THE MOST potent weapon at the box office in 2015 hasn’t been special effects or superheroes but nostalgia.
 
Film reviews: Star Wars: The Force Awakens and Snoopy & Charlie Brown: A Peanuts Movie
Hans Solo (Harrison Ford) and Chewbacca (Peter Mayhew)
 
Star Wars: The Force Awakens (12A, 135mins)
Director: JJ Abrams
Stars: John Boyega, Daisy Ridley, Oscar Isaac, Harrison Ford, Mark Hamill, Carrie Fisher, Domhnall Gleeson
The biggest blockbusters have dripped in it, giving adults the chance to relive formative movie experiences while the film also captures a new generation. 
Jurassic World and Spectre were steeped in references to the earlier films, replaying exact scenes with a fresh twist, and now comes the biggest nostalgia trip of all: Star Wars: The Force Awakens. 
Writer-director JJ Abrams had one task: to bury memories of the awful prequels directed by George Lucas and make people fall in love with Star Wars again, thereby laying the groundwork for umpteen sequels and spin-offs; Disney paid £2.5billion for LucasFilm in 2012 and want a return.
The executives can rest easy. The Force Awakens delivers exactly what was required: a celebration of what everyone loves most about the original, including the return of all the key characters with enough new elements to keep it fresh and exciting.

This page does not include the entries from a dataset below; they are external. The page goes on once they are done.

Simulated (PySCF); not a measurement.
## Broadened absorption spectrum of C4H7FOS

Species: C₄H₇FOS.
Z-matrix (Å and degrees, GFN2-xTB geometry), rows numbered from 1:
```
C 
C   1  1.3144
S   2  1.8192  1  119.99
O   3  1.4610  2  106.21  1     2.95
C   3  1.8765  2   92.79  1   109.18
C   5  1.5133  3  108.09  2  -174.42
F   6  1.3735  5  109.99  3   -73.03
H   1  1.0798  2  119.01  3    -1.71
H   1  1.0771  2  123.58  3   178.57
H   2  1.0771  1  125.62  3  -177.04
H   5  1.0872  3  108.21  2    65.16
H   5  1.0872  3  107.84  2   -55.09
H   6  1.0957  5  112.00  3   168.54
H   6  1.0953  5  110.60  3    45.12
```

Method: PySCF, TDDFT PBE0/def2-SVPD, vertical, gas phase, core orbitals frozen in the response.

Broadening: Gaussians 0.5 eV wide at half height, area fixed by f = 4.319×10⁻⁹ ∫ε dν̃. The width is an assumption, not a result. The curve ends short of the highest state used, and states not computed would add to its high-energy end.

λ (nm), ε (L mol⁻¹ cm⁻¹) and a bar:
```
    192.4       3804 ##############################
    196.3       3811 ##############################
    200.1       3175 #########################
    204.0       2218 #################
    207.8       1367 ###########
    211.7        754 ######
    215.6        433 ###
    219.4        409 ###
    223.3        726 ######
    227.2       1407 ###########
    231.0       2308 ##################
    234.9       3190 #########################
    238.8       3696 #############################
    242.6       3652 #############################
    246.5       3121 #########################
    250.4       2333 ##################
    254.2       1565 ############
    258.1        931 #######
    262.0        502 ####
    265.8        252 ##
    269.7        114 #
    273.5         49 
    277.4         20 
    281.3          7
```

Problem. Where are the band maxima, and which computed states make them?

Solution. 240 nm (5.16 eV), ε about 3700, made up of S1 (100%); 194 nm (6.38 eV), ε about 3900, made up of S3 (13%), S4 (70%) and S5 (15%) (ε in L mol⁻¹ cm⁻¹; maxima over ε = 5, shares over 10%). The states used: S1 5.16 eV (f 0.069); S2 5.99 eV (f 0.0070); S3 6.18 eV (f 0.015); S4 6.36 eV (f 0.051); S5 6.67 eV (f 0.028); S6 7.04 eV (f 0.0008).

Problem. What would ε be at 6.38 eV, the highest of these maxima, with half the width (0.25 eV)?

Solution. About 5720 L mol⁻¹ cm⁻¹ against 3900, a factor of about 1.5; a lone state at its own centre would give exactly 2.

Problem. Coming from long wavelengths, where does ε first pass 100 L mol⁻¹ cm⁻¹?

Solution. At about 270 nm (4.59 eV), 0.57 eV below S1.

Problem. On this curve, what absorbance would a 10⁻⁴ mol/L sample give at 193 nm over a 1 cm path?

You could almost argue that the picture is too reminiscent of the original. Parallels include a droid carrying a secret message, a character with serious daddy issues and a weapon just like the Death Star but 10 times the size. However, it is executed with such charm, brio and good humour you can only tip your hat to the filmmakers.
 

Film reviews: Star Wars: The Force Awakens and Snoopy & Charlie Brown: A Peanuts Movie
The Force Awakens is a celebration of what everyone loves most about the original

 
It also contains one shocking plot development that elevates the film from mere homage to a vital new chapter in its own right, arriving at just the right moment when you are beginning to wonder if the picture will slough off the shadow of the original.
It’s at this point, about two thirds in, that The Force Awakens forges its own identity, creating enough reverberations to fuel another trilogy – and maybe even induce a tear.
Unlike the deathly dull, tortuously plotted prequels (who can forget the heart-sinking “crawl” at the start of The Phantom Menace, all about trade routes and taxation) 
The Force Awakens goes back to basics with a pleasingly simple plot about good versus evil, propelled along by a mystery: where is Luke Skywalker (Mark Hamill)?
The legendary Jedi is wanted by the First Order (the bad guys who have emerged from the ashes of the Evil Empire) as a vital scalp in their quest to crush the Resistance, the good guys who still do battle in X-wing fighters and wear red overalls. 
In other words, despite the 30 years that have passed since Return Of The Jedi, not much in the galaxy has changed. What we do have are new personnel who are introduced in the rip-roaring opening section after the First Order lays waste to a village on the desert planet of Jakku, where a secret map to Luke’s whereabouts is located.
 
There is the dashing Poe Dameron (Oscar Isaac), “the best pilot in the Resistance”, who is attempting to retrieve the map plus two young new heroes thrust together by circumstance: Stormtrooper Finn (John Boyega), who feels uncomfortable siding with evil and pulls a runner from the First Order, and Rey (Daisy Ridley) a good-hearted “scavenger” who inadvertently comes into possession of the map.
The likeable pair, played by virtual unknown British actors (this is Ridley’s movie debut) are a big reason for the film’s success. Boyega thrums with charisma and is delightfully gobby but no obvious hero; ruled by self-preservation he’s never far from breaking into a panicky sweat. 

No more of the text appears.